Here's the thing with the personal experience card. Sometimes it's valid and sometimes it isn't.
Your average woman would know and notice a lot more of ingrained sexism in society, thus the experiences of a woman are more valid than the general day-to-day observations of a man. Similarly a black person will know more about racism than a white person, a trans person know more about transphobia than a non trans. All perfectly reasonable, all perfectly legitimate.
A woman from London who has never left the UK on the other hand, will likely know next to nothing about the sexism inherent in Vancouver, say, whereas a man from Vancouver may or may not know more. A black man who has lived all his life in Nairobi won't know about racism in New York etc etc.

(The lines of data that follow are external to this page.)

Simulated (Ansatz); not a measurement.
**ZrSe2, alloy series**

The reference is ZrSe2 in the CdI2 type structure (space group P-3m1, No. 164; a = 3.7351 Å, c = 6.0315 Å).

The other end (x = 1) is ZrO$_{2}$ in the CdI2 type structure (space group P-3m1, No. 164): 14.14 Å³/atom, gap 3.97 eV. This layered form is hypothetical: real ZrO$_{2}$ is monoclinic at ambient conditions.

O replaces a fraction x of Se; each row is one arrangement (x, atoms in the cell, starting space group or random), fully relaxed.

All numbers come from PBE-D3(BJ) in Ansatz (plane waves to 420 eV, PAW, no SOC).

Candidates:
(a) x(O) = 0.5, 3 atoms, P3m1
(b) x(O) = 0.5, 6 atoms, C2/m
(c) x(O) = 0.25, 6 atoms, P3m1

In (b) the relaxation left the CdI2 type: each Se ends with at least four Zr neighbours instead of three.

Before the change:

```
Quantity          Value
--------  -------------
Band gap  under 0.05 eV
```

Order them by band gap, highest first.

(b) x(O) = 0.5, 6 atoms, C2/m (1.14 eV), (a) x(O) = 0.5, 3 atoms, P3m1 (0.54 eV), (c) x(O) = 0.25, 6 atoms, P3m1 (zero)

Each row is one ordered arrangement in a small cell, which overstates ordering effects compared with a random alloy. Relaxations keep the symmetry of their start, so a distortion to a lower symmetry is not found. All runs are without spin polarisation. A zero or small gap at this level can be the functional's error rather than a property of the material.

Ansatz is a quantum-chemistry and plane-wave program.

Equally, you might be a particularly fortunate or unfortunate individual experiencing less or more of the inherent prejudice than another member of the same group. A lucky black man (in this particular sphere of luck), maybe a rich dentist may know less of racial struggles than a black man from a poor neighbourhood because he's experienced less, whereas a black guy in the rural Deep South might know more than a suburbanite because he's experienced more.
That's why critical evaluation is a useful tool. Personal experience, particularly when weighted with membership of a minority or underprivileged class is a useful knowledge base, but even within such classes, there is a lot of variation.
Plus, of course, being a member of a particular group doesn't mean that you're immune to false positives. I remember being told a story by an American friend (and, truth be told, it's incredibly difficult to imagine the same thing happening in the UK, so you're absolutely right about experiences in one country not necessarily translating to experiences in another) at his work. A delivery guy, rather than going in via the delivery entrance at the back of the building, went in through the front. My friend, while signing for the parcel, jokingly said "aren't you people supposed to go round the back?". The delivery man was extremely offended because he was black, and thought that my friend was saying that black people should use the back entrances of buildings. The fact that there were potential racial implications to what he was saying hadn't even occurred to my friend, who was making a generic delivery person joke.
Now, they sorted it out and shook hands but had they not, had the delivery guy not made a big deal out of it (either because he didn't feel like getting into an argument, or because he didn't have the confidence to make an issue of it) that delivery guy would have gone away thinking that he'd just experienced a shocking example of racism. And perhaps there's a case to be made that my friend
should have thought of the potential implications of what he was about to say (although, ironically, that would have involved thinking of the delivery guy's race as his primary characteristic, which I'd say was one of the defining characteristics of racism), but I don't think that you can say that what he said was actually racist. Certainly not in intent.
But how many times do people generally believe that they've experienced some form of prejudice when they actually haven't? This is not to belittle or discount the experiences of those people, or indeed to claim that prejudices don't exist and aren't a huge problem, but just to point out that our experiences of reality aren't necessarily an accurate representation of reality and that they therefore should always be approached with a degree of scepticism, and empirical data should always be preferred, if such a thing is possible.
It would have been legitimate for the delivery guy to feel like he'd just encountered racism. That doesn't mean that he did.